BITTER FIGHT LINGERS OVER MINGO SCHOOL - Remote Location Over Abandoned Mines Raises Questions

(10/01/2008)

Photo by   earth.google.com

By Bob Weaver

This is an aerial view of a remote mountaintop removal site that West Virginia education officials have chosen for the new Mingo consolidated high school.

The coal company, which has changed hands three times, is donating the site to Mingo County for a new consolidated school, which could cost in excess of $75 million, not including expensive infrastructure required to connect the site to a highway and utilities.

The costs will be borne by taxpayers.

Consolidated schools have yet to save the taxpayer money.

The coal outfit has received major breaks, including not needing a coal mining permit, breaks on reclamation and being given a no-bid contract for King Coal Highway road construction.

The project is a centerpiece for the Mingo County Re-Development Authority, which needs the school in that location to facilitate their development project.

Mingo County board president Charles "Butch" West says "Follow the money," indicating much of the development project is linked to key Mingo County citizens that will profiteer from the construction.

It will certainly be among the most expensive schools ever built in West Virginia for about 800 students.

West says "The price tag is enormous."

The coal company, after removing millions of dollars of coal, will provide an 80-foot fill on which to build the school, the construction is now set for 2011.

State officials remain blind-sighted that the site sits over several abandoned underground mines, one of which has been burning for several years.

The site is far removed from basic services that provide for student health and safety.

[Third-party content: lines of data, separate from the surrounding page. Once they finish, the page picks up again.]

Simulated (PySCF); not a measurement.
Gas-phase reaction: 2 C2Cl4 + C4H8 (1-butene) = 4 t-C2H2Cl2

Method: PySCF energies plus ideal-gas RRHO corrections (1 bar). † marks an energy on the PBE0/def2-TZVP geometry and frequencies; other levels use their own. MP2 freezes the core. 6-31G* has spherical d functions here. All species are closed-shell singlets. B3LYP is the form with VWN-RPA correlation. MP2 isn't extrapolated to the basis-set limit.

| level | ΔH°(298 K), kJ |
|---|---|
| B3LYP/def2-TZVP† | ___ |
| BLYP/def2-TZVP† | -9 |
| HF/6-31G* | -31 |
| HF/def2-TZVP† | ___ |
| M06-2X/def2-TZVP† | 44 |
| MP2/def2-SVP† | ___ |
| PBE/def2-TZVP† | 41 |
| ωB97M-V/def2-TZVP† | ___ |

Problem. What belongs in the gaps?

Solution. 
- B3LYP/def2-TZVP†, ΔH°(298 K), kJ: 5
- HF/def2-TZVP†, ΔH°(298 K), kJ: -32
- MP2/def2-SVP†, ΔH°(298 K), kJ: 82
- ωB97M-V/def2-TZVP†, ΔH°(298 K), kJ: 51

Mingo County citizens have widely opposed the closure of five high schools, creating long bus rides for many students, even electing four school members to represent their opposition.

State courts have ruled, based on state code, that educational bureaucrats have authority over elected officials or county opinion, when the state takes-over county school systems.

Mingo citizens will be voting on a levy in November. While that money will initially be directed toward operating costs, it could then be shifted to finance the consolidated school.

Challenge WV has called consolidation efforts the use of a "bloody hammer," a move frequently undertaken when the state education officials take over county school systems.

Mingo County board member Bill Duty claims that reasons used by the state for the take-over have only gotten worse under state management, wondering why "No one is holding them accountable."